Grab yourself a heat gun, rubber eraser, and a microfiber cloth for this next part. Slowly heat up the adhesive strip with one hand, and have the rubber eraser in the drill ready to go in the other hand. Once the adhesive is soft and tacky, let that rubber eraser work it's magic. From there it's just a wash-and-repeat, until all of the adhesive is removed. The microfiber will brush away the used rubber eraser. NOTE: as the rubber eraser is spinning you may see some white marks/streaks behind the yellow crumbs from the rubber eraser. It wiped away no problem which made me think it wasn't scratched off clear coat, but I did have a flash moment a few times where I thought I had scratched the clear coat all to hell.
**WARNING** If you are holding the heat gun in your non-dominant hand and the drill/rubber eraser in your dominant hand, make sure that after heating the adhesive and you switch over to the drill, be aware as to where you are pointing the heat gun while using the rubber eraser. You don't want to accidentally overheat your paint, or have the gun pointed at you or your bumper, or any other thing that isn't ugly adhesive strip.
This last part is where you may or may not want to continue with this project. I cut out some 1/2" vinyl dots to cover the mounting holes in the rear hatch. If you are someone who would prefer a seamless custom look, this will probably look awful to you and you should consider having this professionally done. I'm right there with you in regards to the clean aesthetic, but the cost doesn't provide much value to me. This was a good economical option that looks better than stock. I'm not in love with it like I would be if it was done by a body shop, but for 20 minutes of my time I like it.
I've got three ideas to make this look better next time.
1. Thicker automotive vinyl for potential longevity or to prevent the vinyl from depressing into the emblem hole. For anyone who knows vinyl I'm thinking 3M Scotchlite or perhaps something a touch thicker from R-Tape.
2. Cut the dots to roughly 5/16" so there is less to see and hopefully a smoother finish. Potential downside would be lack of longevity because of the reduced surface area.
3. Use a cheap fridge magnet with one layer of plastic wrap (for paint protection) to apply even, firm pressure on the vinyl to seal it properly to the surface of the hatch and keep the vinyl from depressing into the emblem holes. Kinda janky, but that's the best I could come up with off the top of my head. If you wanna get crazy you could apply some bondo to the holes and then use the vinyl. I don't know much about bondo, so I would refrain from that until speaking with someone who would know more, because that seems like a commitment that I wouldn't want to make without researching.

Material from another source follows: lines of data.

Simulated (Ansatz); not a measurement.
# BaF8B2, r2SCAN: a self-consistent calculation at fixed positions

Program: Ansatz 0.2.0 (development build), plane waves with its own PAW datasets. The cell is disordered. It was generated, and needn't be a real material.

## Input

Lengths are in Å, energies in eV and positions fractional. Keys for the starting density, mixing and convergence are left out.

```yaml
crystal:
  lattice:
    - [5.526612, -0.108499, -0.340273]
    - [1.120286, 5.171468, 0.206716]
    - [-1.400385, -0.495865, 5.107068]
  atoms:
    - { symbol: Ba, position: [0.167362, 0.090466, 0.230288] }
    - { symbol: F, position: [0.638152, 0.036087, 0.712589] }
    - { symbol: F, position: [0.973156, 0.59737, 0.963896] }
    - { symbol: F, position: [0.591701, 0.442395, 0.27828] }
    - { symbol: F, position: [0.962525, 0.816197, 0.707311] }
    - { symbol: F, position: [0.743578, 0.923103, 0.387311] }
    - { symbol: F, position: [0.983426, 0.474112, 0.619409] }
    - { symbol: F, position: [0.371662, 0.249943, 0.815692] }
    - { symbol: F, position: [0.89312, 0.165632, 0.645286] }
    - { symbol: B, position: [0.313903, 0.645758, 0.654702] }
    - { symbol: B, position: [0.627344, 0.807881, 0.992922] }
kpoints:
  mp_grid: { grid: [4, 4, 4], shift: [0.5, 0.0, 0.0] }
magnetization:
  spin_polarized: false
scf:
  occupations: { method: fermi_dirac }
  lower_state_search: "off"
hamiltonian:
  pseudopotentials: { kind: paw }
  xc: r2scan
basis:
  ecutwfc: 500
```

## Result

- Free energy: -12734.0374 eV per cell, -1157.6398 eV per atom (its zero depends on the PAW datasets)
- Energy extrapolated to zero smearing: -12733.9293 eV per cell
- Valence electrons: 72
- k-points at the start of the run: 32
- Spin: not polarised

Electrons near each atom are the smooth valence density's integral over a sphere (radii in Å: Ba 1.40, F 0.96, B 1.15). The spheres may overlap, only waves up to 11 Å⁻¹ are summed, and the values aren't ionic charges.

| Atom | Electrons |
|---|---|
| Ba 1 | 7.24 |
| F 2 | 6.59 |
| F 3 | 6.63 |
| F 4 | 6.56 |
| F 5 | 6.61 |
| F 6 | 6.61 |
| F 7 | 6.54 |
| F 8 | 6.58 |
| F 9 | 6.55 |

Washed and looking pretty clean from a few feet away.

Unwashed, but still looking clean(er) from a few feet away.

Skyactiv badge removed

Mazda emblem. Those aren't scratches, that's residual dirt and a little bit of leftover adhesive. If you use the very edge of the eraser, it makes getting these last fine spots of adhesive much quicker.

The small scratch is from my last attempt at removing the badge, not this time. Lesson learned on my part.

1/2" vinyl dots. I would guess this is something around 2mil/120 micron...? If anyone here has any better knowledge of automotive wrap/film, perhaps you could chime in to offer some feedback.
Items needed:
Plastic pry tool
Rubber Eraser
microfiber cloth
Vinyl dots to cover emblem holes (I've got extra dots that I cut and can mail them to you if you have a black CX-9)
Good tunes
Optional items:
Beer / cocktail
Cigar
Man's best friend(s)
The three badges on the rear of the vehicle all have plastic pegs holding them in place. First thing you should do is open the hatch so the emblems are at a good height for you so you aren't straining. Otherwise, grab a short stool or a milk crate and grab a seat so you aren't left standing hunched over. Next thing to do is use a plastic prying tool and work those emblems off. I just started on one of the edges and from there it's just a wiggle and push with a lift and the occasional pry action. After enough of those you've got a bunch of ugly adhesive strip left over, but a hatch that is on its way to looking clean and badge free.
Grab yourself a heat gun, rubber eraser, and a microfiber cloth for this next part. Slowly heat up the adhesive strip with one hand, and have the rubber eraser in the drill ready to go in the other hand. Once the adhesive is soft and tacky, let that rubber eraser work it's magic. From there it's just a wash-and-repeat, until all of the adhesive is removed. The microfiber will brush away the used rubber eraser. NOTE: as the rubber eraser is spinning you may see some white marks/streaks behind the yellow crumbs from the rubber eraser. It wiped away no problem which made me think it wasn't scratched off clear coat, but I did have a flash moment a few times where I thought I had scratched the clear coat all to hell.
**WARNING** If you are holding the heat gun in your non-dominant hand and the drill/rubber eraser in your dominant hand, make sure that after heating the adhesive and you switch over to the drill, be aware as to where you are pointing the heat gun while using the rubber eraser. You don't want to accidentally overheat your paint, or have the gun pointed at you or your bumper, or any other thing that isn't ugly adhesive strip.
This last part is where you may or may not want to continue with this project. I cut out some 1/2" vinyl dots to cover the mounting holes in the rear hatch. If you are someone who would prefer a seamless custom look, this will probably look awful to you and you should consider having this professionally done. I'm right there with you in regards to the clean aesthetic, but the cost doesn't provide much value to me. This was a good economical option that looks better than stock. I'm not in love with it like I would be if it was done by a body shop, but for 20 minutes of my time I like it.
I've got three ideas to make this look better next time.
1. Thicker automotive vinyl for potential longevity or to prevent the vinyl from depressing into the emblem hole. For anyone who knows vinyl I'm thinking 3M Scotchlite or perhaps something a touch thicker from R-Tape.
2. Cut the dots to roughly 5/16" so there is less to see and hopefully a smoother finish. Potential downside would be lack of longevity because of the reduced surface area.
3. Use a cheap fridge magnet with one layer of plastic wrap (for paint protection) to apply even, firm pressure on the vinyl to seal it properly to the surface of the hatch and keep the vinyl from depressing into the emblem holes. Kinda janky, but that's the best I could come up with off the top of my head. If you wanna get crazy you could apply some bondo to the holes and then use the vinyl. I don't know much about bondo, so I would refrain from that until speaking with someone who would know more, because that seems like a commitment that I wouldn't want to make without researching.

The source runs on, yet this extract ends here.